Recogito 2: linked data without the pointy brackets

Valeria Vitale (Institute of Classical Studies)

Digital Classicist London seminar 2017

Friday June 16th at 16:30, in room G34, Senate House, Malet Street, London WC1E 7HU

Livecast at Digital Classicist London YouTube channel.

This seminar will introduce the new version of Recogito, the free online tool developed by Pelagios Commons to create and share semantic annotations, and how it has been improved according to the feedback gathered from the community during the prototype phase.

The talk will start with a brief introduction to Linked Open Data, and in particular GeoData, and how they can be used to enhance the study and communication of the past, creating, sharing and analysing semantic connections between data contributed by different authors. It will then proceed to show how Recogito allows the production of digital annotations on historical documents, and what is its relevance in scholarly research.

Recogito 2 displays a simple and clear interface that features a set of option to create annotations about places, people and events on documents in different formats: texts, images and tabular data. More specifically, for place-names and other geographical references, Recogito enables users to associate each annotations with its geo-coordinates, creating a link with the information stored in a number of digital gazetteers, including some dedicated to the ancient world such as Pleiades and the Digital Atlas of the Roman Empire, or other contemporary like Geonames. Unlike its former version, where all users were annotating the same copy of each document, in Recogito 2 users can upload documents in their personal working space and choose the degree of collaboration and openness that better suits a project, or its different stages: from individual annotations only visible to the creator, to real time collaborative annotations of the same document, to Linked Open Data available for all to search and download.

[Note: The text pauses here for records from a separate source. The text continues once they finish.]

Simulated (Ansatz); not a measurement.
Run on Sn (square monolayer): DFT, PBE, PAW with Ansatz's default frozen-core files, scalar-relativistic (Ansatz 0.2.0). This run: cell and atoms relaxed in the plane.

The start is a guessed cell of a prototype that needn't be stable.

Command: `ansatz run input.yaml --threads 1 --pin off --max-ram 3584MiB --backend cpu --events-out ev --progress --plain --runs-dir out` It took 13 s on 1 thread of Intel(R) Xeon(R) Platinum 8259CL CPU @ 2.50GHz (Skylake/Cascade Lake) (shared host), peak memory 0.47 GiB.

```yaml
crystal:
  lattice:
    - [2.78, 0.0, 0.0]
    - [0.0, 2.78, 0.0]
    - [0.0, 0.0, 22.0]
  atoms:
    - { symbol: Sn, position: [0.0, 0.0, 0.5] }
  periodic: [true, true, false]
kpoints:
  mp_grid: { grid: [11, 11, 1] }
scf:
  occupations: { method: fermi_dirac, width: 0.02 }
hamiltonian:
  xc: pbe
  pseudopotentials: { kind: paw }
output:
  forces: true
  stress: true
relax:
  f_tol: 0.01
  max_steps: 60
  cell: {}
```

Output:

Designed primarily for geographical information, Recogito represents a powerful tool to study and analyse ancient documents and their relationships in a spatial perspective, but is also flexible enough to be used in wider contexts. Recogito can be seen as a standalone annotation tool as well as a useful intermediate step in a more complex research workflow. In fact, all annotations created in Recogito can be subsequently downloaded in a variety of standard digital formats including CSV, RDF XML, JSON-LD, and TEI, and then imported and further processed in multiple other applications from GIS to network analysis software.

Thanks to Recogito’s user friendly design, researchers without any previous knowledge of formal languages such as RDF XML or GeoJSON are able to create valid semantic annotations on their digital documents. In this sense, Recogito allows collaboration among researchers with different skills, and levels of expertise and helps lowering one of the barriers that often prevents non expert users, and especially humanists, from experimenting with digital approaches in their own research.

The seminar will present what is new in this version of Recogito, offer a live demonstration of its functionalities and discuss some examples of applications, especially focussing on case studies related to the classical world.